Tuesday, June 15, 2010


The Times reports that oil executives have told a House panel investigating the Deepwater Horizon spill that the disaster is an aberration—“a rare event their companies are not likely to repeat.”

They actually said that? No way. Why wouldn’t they tell Congress that such accidents are inevitable and that no one can possibly predict when another one will occur?

(Later, behind closed doors, I’m sure the executives also admitted that their companies are devoted to high profits and they routinely trade off safety considerations in order to squeeze every possible dollar out of drilling operations whenever possible.)

Why does the government even hold these hearings? It’s not like some new information is going to emerge whereby these guys are going to come clean on all the corners they cut and the myriad ways in which our environment has been and will be further devastated by their actions and inactions.

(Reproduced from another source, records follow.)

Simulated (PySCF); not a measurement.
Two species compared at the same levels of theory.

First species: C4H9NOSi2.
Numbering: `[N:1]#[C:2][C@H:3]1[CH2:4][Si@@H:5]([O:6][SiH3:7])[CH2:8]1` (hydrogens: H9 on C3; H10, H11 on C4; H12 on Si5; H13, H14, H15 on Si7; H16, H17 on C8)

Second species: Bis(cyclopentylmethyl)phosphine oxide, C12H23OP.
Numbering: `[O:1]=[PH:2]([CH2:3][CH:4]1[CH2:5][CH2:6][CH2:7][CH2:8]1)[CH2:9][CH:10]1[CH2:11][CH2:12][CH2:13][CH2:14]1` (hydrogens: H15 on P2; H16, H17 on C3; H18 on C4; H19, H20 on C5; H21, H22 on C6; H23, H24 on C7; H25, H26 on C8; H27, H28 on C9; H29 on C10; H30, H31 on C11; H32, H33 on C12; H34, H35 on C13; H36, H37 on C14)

I suppose the public flogging is a good thing; it’s fun to see sleazebags in expensive suits squirm a bit, but it seems to me that time and effort would be better spent in having the executives out there in hazmats suits scooping up tar balls.

Then, when they got nice and sticky, we could cover them in feathers and ride them out of town on a rail.

I guess I’m just getting cynical about the progress of things; by now, you’d think that the oil leak would have been plugged and the overall focus could be on the clean-up. Consequently, here’s my thought of the day: how about we start by jamming Tony Hayward into the hole; if that doesn’t work, we just go ahead and continuing inserting one BP executive after another into the gusher is capped. Of course, we’ll do it humanely: every oil baron who is used, will have just as much a chance of survival as the nearby marine life.

And if any don’t make it, no worries: it’s just an aberration.